An important distinction that is rarely respected is the one between the expert and the authority.
Authority: Power to Enforce a Decision. A police officer is an authority. If they stop you, they can put you under arrest. Even if they do so on the basis of a mistake—if it turns out that you are not guilty of what they are accusing you of—they still possessed the authority to arrest you.
Expertise: Knowledge to Explain and Decide a Controversy. This is why at trial, in places that maintain respect for evidence, the expert is not the same as the prosecuting authority. The expert is a special witness called in to elucidate the controversy.
Judges in their courts and professors in their classes are both experts and authorities in their domains. However, there are limits, and their decisions can be audited.

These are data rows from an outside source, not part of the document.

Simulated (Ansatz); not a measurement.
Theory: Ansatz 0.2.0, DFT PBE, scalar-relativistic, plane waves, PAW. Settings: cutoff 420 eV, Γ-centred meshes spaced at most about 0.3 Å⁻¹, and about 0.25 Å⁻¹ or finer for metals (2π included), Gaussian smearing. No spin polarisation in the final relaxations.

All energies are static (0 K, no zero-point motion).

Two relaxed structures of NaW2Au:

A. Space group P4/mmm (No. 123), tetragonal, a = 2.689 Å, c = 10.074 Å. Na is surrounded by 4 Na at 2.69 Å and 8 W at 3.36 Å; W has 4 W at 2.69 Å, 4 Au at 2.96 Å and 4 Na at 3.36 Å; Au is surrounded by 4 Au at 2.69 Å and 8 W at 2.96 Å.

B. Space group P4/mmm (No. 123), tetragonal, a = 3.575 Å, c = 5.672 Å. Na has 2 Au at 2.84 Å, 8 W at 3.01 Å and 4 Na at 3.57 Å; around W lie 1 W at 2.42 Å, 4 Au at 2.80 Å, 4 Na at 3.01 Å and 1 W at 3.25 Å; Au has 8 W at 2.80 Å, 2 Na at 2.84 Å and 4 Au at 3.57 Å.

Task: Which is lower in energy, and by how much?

In scholarship, an expert is not just someone who can shed light on a controversy, but also someone who pushes the literature and state of learning
beyond the status quo. In every case I list below, I have produced results that both elucidate controversy and push the literature beyond its previous interpretive states.
In popular imagination, and the way many people who like to cite the scientific literature would put it, expertise is really about acclaim, recognition, and peer review. It’s understandable that people would look at scholarly acclaim and recognition as a sign of expertise. But it’s only a sign, and also an unreliable sign.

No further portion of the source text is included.